Newly released data from CalRecycle show the number of California beverage containers sold and recycled increased from fiscal year 2011 to 2015, according to a recent analysis of the data by the Container Recycling Institute (CRI), a Culver City, California-based nonprofit.
Furthermore, the CalRecycle data show the overall beverage container recycling rate has held roughly steady for the last five years at around 82 percent, CRI says.
“It’s important to celebrate California’s success in recycling over 80 percent of beverage containers: which is more than twice the national rate of 39 percent,” says Susan V. Collins, CRI president. “If the entire country had a container deposit system, we could achieve an 80-percent recycling rate for beverage containers nationwide.”
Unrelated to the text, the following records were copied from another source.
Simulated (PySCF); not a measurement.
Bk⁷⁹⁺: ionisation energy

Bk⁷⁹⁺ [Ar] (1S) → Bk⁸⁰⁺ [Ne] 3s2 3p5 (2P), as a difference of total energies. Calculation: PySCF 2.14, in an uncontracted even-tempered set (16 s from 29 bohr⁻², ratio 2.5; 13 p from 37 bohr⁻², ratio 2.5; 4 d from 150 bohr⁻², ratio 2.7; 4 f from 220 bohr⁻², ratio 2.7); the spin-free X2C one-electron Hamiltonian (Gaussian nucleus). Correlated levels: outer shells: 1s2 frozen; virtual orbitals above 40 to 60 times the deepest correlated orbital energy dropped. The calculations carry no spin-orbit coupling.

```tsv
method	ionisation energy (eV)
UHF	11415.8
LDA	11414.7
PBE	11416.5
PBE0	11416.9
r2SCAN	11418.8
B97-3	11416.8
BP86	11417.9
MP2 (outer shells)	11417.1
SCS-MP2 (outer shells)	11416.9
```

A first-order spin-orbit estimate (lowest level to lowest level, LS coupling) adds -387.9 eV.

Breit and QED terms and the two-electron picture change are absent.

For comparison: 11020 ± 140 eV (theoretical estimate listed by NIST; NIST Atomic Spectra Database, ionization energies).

Collins says two out of every 11 beverage containers recycled in the United States are recycled in California.
According to CRI’s analysis, overall sales of CRV (California Redemption Value) containers grew by 2.2 billion units from fiscal year 2011 to fiscal year 2015: an 11 percent increase. The number of containers recycled topped 18 billion in California in fiscal year 2014/15, an increase of 1.7 billion since fiscal year 2011, CRI reports.
PET (polyethylene terephthalate) bottles saw the biggest recycling rate increase, growing from 66 percent in fiscal year 2011 to 75 percent in fiscal year 2015, CRI says. “This is an important increase because PET bottles now comprise 47 percent of the beverage market: up from 41 percent five years ago,” the nonprofit notes.
Aluminum cans have consistently had the highest recycling rate of all deposit containers and continue to do so, fluctuating between 95 percent and 97 percent, CRI says.
HDPE (high-density polyethylene) recycling fell from 95 percent to 73 percent, though some intermediate years had periods of over-redemption, CRI says. HDPE sales comprise only 1 percent of the total beverage market.
Glass recycling fell by 11 percentage points from 85 percent to 74 percent.
HDPE and glass recycling rates likely have declined as a result of the elimination of the “commingled rate,” a practice whereby non-CRV containers, such as HDPE milk jugs, wine and spirit bottles, were recycled in the same loads with CRV containers, CRI speculates.
“The good news here is that CalRecycle has done a good job of enforcement to make sure that state redemption centers are participating in the program correctly,” Collins says.
The five-year sales increase makes strong recycling rates key to keeping up with the growth of waste being produced, Collins says, but clearly shows the continuation of robust economic activity.
PET beverage bottle sales grew from 8.4 billion to 10.6 billion units, or 27 percent, during that period, fueled by the growth in bottled water packaged in PET.
Glass bottle sales also grew by 13 percent in light of new-age beverage sales growth, though they constitute less than one-third of the amount of PET bottles sold.
During the five-year period, aluminum can and HDPE bottle sales declined by 5 percent and 19 percent, respectively. While aluminum can sales are likely to continue to be negatively affected by declines in sales of soda, beer can sales remain strong, and energy drink can sales are growing.
CalRecycle’s data is available here. CRI also drew upon some older reports from CalRecycle’s archives for its five-year analysis.